Ryan addressed some 300 leaders of the Anti-Defamation League of B’nai B’rith at a luncheon session of the agency’s National Commission where Anthony DeVito, a former immigration and Naturalization Service (INS) investigator was presented with the ADL’s “Pursuer of Justice Award.” It was conferred in recognition of his “extraordinary valor, dedication and self-sacrifice in apprehending Nazi war criminals living in this country.”

Ryan explained that Nazi war criminals currently in the U.S. came here under the Displaced Persons Act of 1948-51, when the DP administration was “not able to thoroughly investigate and certify each and every immigrant refugee” to verity whether they had been Nazi criminals or collaborators. Replying to a question by the Jewish Telegraphic Agency, the OSI chief said he did not want to comment on the use of alleged Nazi war criminals by the FBI, CIA or other U.S. intelligence agencies. The agencies admitted such utilization to the General Accounting Office GAO), the investigative arm of Congress, in 1978.

DEVITO’S ROLE IN EXTRADITION HALTED

Although more than half of the 16 cases that OSI has under litigation have been implicated during their hearings with involvement with U.S. intelligence agencies, Ryan said “I’m not sure of the full scope of the allegations and until I know all the answers, I won’t discuss it.”
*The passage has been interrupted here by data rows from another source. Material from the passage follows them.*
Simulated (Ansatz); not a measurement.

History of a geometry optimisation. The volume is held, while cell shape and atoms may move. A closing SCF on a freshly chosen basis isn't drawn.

DeVito, who was honored today, opted for early retirement from the INS after accusing that agency of irregularities in prosecuting alleged Nazi war criminals. The award was presented to him by John L. Goldwater, an ADL national commissioner, who hailed his role in the case of Hermine Braunstziner Ryan, a former Queens housewife who was deprived of her U.S. citizenship and extradited to West Germany several years ago for withholding information about her activities as a guard in the notorious Maidanek concentration camp during World War II. No Nazi war criminal has ever been deported from the U.S.

In an interview later about the ADL’s role in the Ryan and other war criminal cases, Abraham Foxman, associate national director, said the ADL had provided background and testimony for the Ryan case and tried to find eye-witnesses. He said “In terms of fact-finding, ADL’s involvement goes way back” although its full-time specialist, Elliott Welles, has been on the staff for only three years.

Foxman noted that the ADL has been involved in fact-finding since 1949 when extradition deportation proceedings began against Andrija Artukovic, who was Minister of Interior in Nazi occupied Croatia during the war and still lives in California.

Foxman, who was born in Poland and is a Holocaust survivor, said that whatever material the ADL gathers at present “is put into the hands of the most capable agency that will use it, the OSI.”